During the Middle Ages in Europe, a pound of ginger was worth the price of a sheep; a pound of mace would buy three sheep or half cow; cloves cost the equivalent of about $20 a pound. Pepper, always the greatest prize, was counted out peppercorn by peppercorn. The guards on London docks even down to Elizabethan times, had to have their pockets sewn up to make sure they didn't steal any spices. In the 11th Century, many towns kept their accounts in pepper; taxes and rents were assessed and paid in this spice and a sack of. pepper was worth a man's life.

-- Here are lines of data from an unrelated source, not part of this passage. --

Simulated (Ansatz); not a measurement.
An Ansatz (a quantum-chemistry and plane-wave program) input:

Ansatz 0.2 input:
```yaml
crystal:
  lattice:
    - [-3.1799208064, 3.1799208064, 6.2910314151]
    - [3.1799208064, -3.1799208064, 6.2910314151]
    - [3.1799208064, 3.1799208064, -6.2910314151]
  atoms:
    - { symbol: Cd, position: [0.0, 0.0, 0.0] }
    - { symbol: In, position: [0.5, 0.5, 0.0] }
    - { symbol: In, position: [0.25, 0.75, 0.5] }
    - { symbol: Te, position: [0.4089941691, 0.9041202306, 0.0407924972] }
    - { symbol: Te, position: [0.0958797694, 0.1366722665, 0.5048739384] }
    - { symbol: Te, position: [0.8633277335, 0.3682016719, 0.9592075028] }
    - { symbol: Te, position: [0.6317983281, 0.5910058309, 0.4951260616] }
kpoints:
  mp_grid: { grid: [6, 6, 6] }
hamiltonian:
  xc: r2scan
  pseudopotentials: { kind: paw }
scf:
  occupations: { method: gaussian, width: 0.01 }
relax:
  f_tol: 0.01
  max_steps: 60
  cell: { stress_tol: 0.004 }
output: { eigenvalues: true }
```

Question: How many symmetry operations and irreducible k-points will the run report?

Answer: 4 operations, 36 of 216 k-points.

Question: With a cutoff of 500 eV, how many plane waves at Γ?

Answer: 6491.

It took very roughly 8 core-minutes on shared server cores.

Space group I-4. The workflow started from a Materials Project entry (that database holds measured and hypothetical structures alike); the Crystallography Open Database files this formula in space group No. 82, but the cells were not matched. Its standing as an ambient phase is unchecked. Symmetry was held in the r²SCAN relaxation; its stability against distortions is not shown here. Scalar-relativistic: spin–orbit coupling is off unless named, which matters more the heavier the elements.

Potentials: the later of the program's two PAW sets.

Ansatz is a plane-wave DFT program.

One day, in the year 1271, a young Venetian set out with his father and uncle on a 24-year journey which was to take them all over Asia, as far as fabled Cathay, or China. His name was Marco Polo and his book of traveler's tales was to lead to the downfall of Venice, the destruction of the Arabian Empire, the discovery of the New World and the opening of trade with the Orient.

Not only had the Polos' wanderings taken them to the rich court of Kublai Khan, "Zipangu" and the land of the Tartars, but Marco Polo was able to tell of the hot countries where he'd seen spices grown. He wrote of Java, "from thence also is obtained the greatest part of the spices that are distributed throughout the world." He told of the door to India, Ormus, "Whose port is frequented by traders from all parts of India, who bring spices and drugs. . . These they dispose to a different set of traders, by whom they are dispersed throughout the world." He described the kingdom of Dely as a place that "produced large quantities of pepper and ginger, with many other articles of spicery."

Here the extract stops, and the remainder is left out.